Google Summer of Code 2024 Final Report
- Name: Meet Soni (@inosmeet)
- Organization: Python Software Foundation
- Sub-organization: cve-bin-tool
- Project: Product Mapping using PURLs
- Proposal: View/Download
Summary
Project Overview
Over the course of GSoC 2024, my project aimed to enhance the cve-bin-tool
by improving its product mapping capabilities to reduce false positives. Initially, the tool relied on explicit, pre-defined
mappings between binary signatures and a list of CPE identifiers. However, this approach had significant limitations. As vulnerabilities evolved and new components emerged, maintaining these mappings
required frequent updates, and the tool struggled with arbitrary product names, such as those found in Rust’s Cargo.lock
files.
To address these issues, my project focused on implementing a more robust and flexible mapping system that integrates seamlessly with the tool’s existing structure. This new system leverages the
purl2cpe
database to handle varied and previously unsupported product names more effectively. By utilizing the purl2cpe
database, the system reduces the need for constant updates and improves the
accuracy of vulnerability detection.
What is purl2cpe ?
The purl2cpe is a database that contains relations between CPEs (Common Product Enumerator) and PURLs (Package URL). PURL is an open specification that standardizes identification and location of software packages/versions in their respective repositories.

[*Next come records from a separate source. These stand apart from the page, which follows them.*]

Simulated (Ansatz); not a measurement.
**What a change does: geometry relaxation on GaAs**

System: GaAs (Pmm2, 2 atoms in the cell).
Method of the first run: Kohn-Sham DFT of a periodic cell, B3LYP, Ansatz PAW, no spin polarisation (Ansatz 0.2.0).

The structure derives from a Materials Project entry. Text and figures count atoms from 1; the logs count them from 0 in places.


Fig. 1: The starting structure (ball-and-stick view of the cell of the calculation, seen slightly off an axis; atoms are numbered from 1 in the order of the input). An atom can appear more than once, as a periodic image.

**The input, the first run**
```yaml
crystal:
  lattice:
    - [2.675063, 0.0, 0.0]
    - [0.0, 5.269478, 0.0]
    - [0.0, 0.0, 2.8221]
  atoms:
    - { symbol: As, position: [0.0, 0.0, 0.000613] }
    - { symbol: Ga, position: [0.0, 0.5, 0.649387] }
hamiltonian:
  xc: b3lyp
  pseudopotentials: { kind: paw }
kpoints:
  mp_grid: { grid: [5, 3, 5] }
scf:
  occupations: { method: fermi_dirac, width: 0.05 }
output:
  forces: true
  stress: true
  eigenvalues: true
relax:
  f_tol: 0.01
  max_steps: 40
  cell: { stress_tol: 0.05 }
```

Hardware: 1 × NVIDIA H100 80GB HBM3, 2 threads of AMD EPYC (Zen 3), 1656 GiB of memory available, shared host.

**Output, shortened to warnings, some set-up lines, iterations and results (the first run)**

While CPEs provide a precise identification for components and versions, they do not provide an easy way to connect these vulnerable component versions with their respective Open Source repositories. These connections must be made available by human curation.
purl2cpe makes it easy for anyone to monitor the packages they use for known vulnerabilities.
Why We Needed the Mismatch Database
To further reduce false positives, especially in cases where purl2cpe
does not find a match, we developed the mismatch database. Previously, when no match was found, the tool would revert to searching
product names directly, which led to incorrect associations with vulnerabilities. The mismatch database serves as a source of “anti-matching” information, ensuring that similarly named but unrelated
products do not cause false positives.
Potential Uses Beyond cve-bin-tool
While initially intended for cve-bin-tool
, this database has the potential to be useful outside of the project as well. By making it available, we hope to support efforts in the broader community to
de-duplicate similarly named software components and enhance the accuracy of vulnerability management tools.
Resolving Key Issues
Through this project, I was able to resolve key issues identified in the community (issue #3152, issue #3179), contributing to a more reliable and scalable solution for vulnerability management.
Tasks Achieved
Integrate purl2cpe database:
PRs:
Mismatch database:
PRs:
- intel/cve-bin-tool#4206
- intel/cve-bin-tool#4223
- intel/cve-bin-tool#4225
- intel/cve-bin-tool#4236
- intel/cve-bin-tool#4239
- intel/cve-bin-tool#4245
- intel/cve-bin-tool#4246
- intel/cve-bin-tool#4247
- intel/cve-bin-tool#4248
- intel/cve-bin-tool#4264
- intel/cve-bin-tool#4268
- intel/cve-bin-tool#4269
- intel/cve-bin-tool#4280
- intel/cve-bin-tool#4283
- intel/cve-bin-tool#4292
- intel/cve-bin-tool#4356
Convert Mismatch database into a standalone entity:
PRs:
Future Work
Expanding the Mismatch Database
The current implementation of the mismatch database focuses primarily on vendors. This approach is useful but faces challenges when dealing with unknown vendors. As highlighted in issue #3193, unknown vendors can lead to gaps in data and unresolved mismatches.
To address these limitations, there is potential to expand the database to include additional attributes such as invalid purls and more. By broadening the scope, we can enhance the database’s ability to handle complex cases, improve the accuracy of vulnerability detection, and reduce the likelihood of false positives.
What stood out to me:
What I really enjoyed during this period was having the freedom to make decisions and try things my way. It felt great to have that level of ownership. Working alongside industry experts was a huge bonus— I got to learn from their experience while still having the space to explore and grow on my own. Overall, it was a super empowering experience.
Looking back, If I had a chance to do it all over again, I’d just sprinkle in a bit more structure to balance the freedom with some checkpoints—because even the best adventures can benefit from a few guiding stars.
I want to extend my heartfelt thanks to Google for providing this incredible opportunity through the GSoC program. It’s been an amazing journey of learning and growth. A big thank you to the Python Software Foundation for fostering such a vibrant community.
I’m especially grateful to my mentors, Terri Oda, Anthony Harrison and Ben Lewis. Your guidance, patience, and encouragement made all the difference. Thank you for believing in me and helping me navigate this project with confidence. This experience wouldn’t have been the same without your support.
Lastly, a shoutout to my fellow GSoC contributor, Sanskar. Collaborating with you made this journey even more rewarding. I’m glad we could support each other along the way.